Search code examples
rrcpp

Why is my Rcpp function crashing when using a large input matrix?


I made a simple Rcpp fucntion to calculate all pearson correlation coefficients that can be computed from all row combinations of an input matrix E. The results are stored with 4 decimals of precision (in intger format) in a vector v. The function works fine if the dimensions of E aren't too large but just crashes when I test with a data size similar to that of the real data that I want to process with the function.

Here is the Rccp code:

#include <Rcpp.h>
using namespace Rcpp;
// [[Rcpp::export]]
void pearson(NumericMatrix E, IntegerVector v){
    int rows = E.nrow();
    int cols = E.ncol();
    int j, irow, jrow;
    double rowsum;
    NumericVector means(rows);
    int k = 0;
    double cov, varx, vary;
    double pearson;

    for(irow = 0; irow < rows; irow++){
        rowsum = 0;
        for(j = 0; j < cols; j++){
            rowsum += E(irow, j);
        }
        means[irow] = rowsum / cols;
    }
    
    for(irow = 0; irow < rows - 1; irow++){
        for(jrow = irow + 1; jrow < rows; jrow++){
            cov = 0;
            varx = 0;
            vary = 0;
            for(j = 0; j < cols; j++) {
                cov += (E(irow, j) - means[irow]) * (E(jrow, j) - means[jrow]);
                varx += std::pow(E(irow, j) - means[irow], 2);
                vary += std::pow(E(jrow, j) - means[jrow], 2);
            }
            pearson = cov / std::sqrt(varx * vary);
            v[k] = (int) (pearson * 10000);
            k++;
        }
    }

}

And then for testing it in R I started with the following:

library(Rcpp)
sourceCpp("pearson.cpp")
testin <- matrix(rnorm(1000 * 1100), nrow = 1000, ncol = 1100)
testout <- integer( (nrow(testin) * (nrow(testin) - 1)) / 2 )
pearson(testin, testout) # success!

However when increasing input size the R session crashes after executing the last line in the following script:

library(Rcpp)
sourceCpp("pearson.cpp")
testin <- matrix(rnorm(16000 * 17000), nrow = 16000, ncol = 17000)
testout <- integer( (nrow(testin) * (nrow(testin) - 1)) / 2 )
pearson(testin, testout) # sad

I feel like this is strange since I'm able to allocate the input and the output just fine before executing the function. Inside the function the output vector is modified by reference. Can't figure out what is wrong. Currently I'm working on machine with 16GB RAM.

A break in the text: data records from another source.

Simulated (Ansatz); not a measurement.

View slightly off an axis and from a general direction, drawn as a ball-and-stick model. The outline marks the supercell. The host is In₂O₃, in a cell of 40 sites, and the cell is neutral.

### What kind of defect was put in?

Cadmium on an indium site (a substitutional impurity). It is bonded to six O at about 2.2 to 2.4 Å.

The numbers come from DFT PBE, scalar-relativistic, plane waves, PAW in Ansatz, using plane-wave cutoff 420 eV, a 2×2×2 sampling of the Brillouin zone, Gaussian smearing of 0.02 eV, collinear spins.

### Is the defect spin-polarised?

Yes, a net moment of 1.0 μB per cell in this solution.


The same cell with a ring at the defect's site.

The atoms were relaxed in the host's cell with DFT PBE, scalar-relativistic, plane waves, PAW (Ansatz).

EDIT: output of sessionInfo()

R version 4.0.4 (2021-02-15)
Platform: x86_64-w64-mingw32/x64 (64-bit)
Running under: Windows >= 8 x64 (build 9200)

Matrix products: default

locale:
[1] LC_COLLATE=Spanish_Mexico.1252 
[2] LC_CTYPE=Spanish_Mexico.1252   
[3] LC_MONETARY=Spanish_Mexico.1252
[4] LC_NUMERIC=C                   
[5] LC_TIME=Spanish_Mexico.1252    

attached base packages:
[1] stats     graphics  grDevices
[4] utils     datasets  methods  
[7] base     

other attached packages:
[1] Rcpp_1.0.5

loaded via a namespace (and not attached):
[1] compiler_4.0.4

Solution

  • Just for the sake of giving closure to this question, I tried to run the function just allocating the inputs and not running the actual algorithm as suggested in the comments and it returns just fine. I think in Windows for some reason when the input reaches a certain size the window will dim and say "not responding" next to the R console's window name. However the function is still running as it will eventually finish if left enough time and the R console's window will return to normal. The fact that the process took so long and that the window looked like when Rcpp crashes led me to think the process was not running and that it was some sort of crash.

    What I ended up doing is programming a parallel version of the algorithm with the aid of this very helpful tutorial by some of the creators of RcppParallel. Since I cannot afford using the base R cor() function due to memory constraints, making the parallel version suited my needs perfectly.